Protecting Decks, Patios, and Porches

Risk Factors:

Shown is a California Chapter 7A compliant decking product (left) and a non-compliant product (right). Both are wood-plastic composite decking products.

 Are the materials used to construct the deck, patio or porch combustible?

  • Examples of combustible materials include solid wood or wood plastic composite products.

  • Some manufacturers are now incorporating fire retardant chemicals into their products, and fire performance information for many decking products is now available on the manufacturer’s website.

  • Wood decking treated with an exterior fire retardant also is available.

Do you have combustible materials stored under or on top of the area?

Is nearby vegetation well maintained?

  • Combustible materials and vegetation can act as a wick and allow the fire to move to the deck and other building materials, igniting it and other items stored underneath or nearby.

  • This is particularly important for decks when the house or business is sited on a sloped lot.

  • Depending on the type and condition of the vegetation, flame lengths on a slope can reach more than 30 feet, so even an elevated deck can be vulnerable.

Steps to reduce the risk of wildfire damage:

Enclosing an elevated deck, patio or porch: 

  • To determine if enclosing your deck, patio or porch would be beneficial, consider whether you store combustible materials underneath it, or if your vegetation management plan is inadequate, particularly in the 0- to 30-foot zone.

  • Avoid storing flammable materials on top of or beneath the deck.

  • Providing sufficient ventilation or other means for water to drain out is a critical step in the enclosure process.

    • The national building code standard requirement for a crawlspace is one square foot of venting for each 150 square feet of floor area. Allow at least this much ventilation and maybe more if you are in a particularly wet area. If you do not allow any wood or wood-based structural support members and boards to dry out, fungal decay will become the biggest threat to your deck, patio or porch.

  • Enclosing your deck, patio or porch will not reduce the risk of the top being exposed to embers. For that, the best protection is to keep the surface clear of leaves, pine needles and other vegetative debris.

  • If the house is supported by a column and beam system, and it doesn’t have skirting around the perimeter, add a skirting of a noncombustible material.
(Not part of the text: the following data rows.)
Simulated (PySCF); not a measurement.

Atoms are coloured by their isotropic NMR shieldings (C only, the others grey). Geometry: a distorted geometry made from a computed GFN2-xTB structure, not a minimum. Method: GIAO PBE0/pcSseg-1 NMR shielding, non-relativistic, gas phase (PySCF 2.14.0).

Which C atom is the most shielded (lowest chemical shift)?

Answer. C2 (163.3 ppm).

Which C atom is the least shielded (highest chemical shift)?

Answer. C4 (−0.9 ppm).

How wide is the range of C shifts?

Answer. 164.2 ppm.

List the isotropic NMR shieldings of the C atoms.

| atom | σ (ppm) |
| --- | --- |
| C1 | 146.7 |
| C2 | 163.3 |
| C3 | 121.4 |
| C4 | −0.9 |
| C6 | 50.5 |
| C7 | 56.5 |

  • Remember to provide vents on all sides to ensure proper ventilation. California’s Building Code has taken the lead in developing guidance for wildfire protections. Learn more about how to choose wildfire-resistant decking materials.

Installing flashing:

  • Attaching a metal flashing strip, approximately 18 inches tall, between the top of the deck, patio or porch and the exterior (combustible) siding can create a barrier between exposure to burning debris ignited by embers and flames near the point where the house intersects with the deck, patio or porch.

  • When attaching the flashing, make sure it is tucked in behind the siding where the top of flashing terminates. This will help prevent water from seeping between the flashing and the siding.

  • Alternatively, if you can find a noncombustible siding material with a similar pattern, the lower two or three courses of siding could be replaced.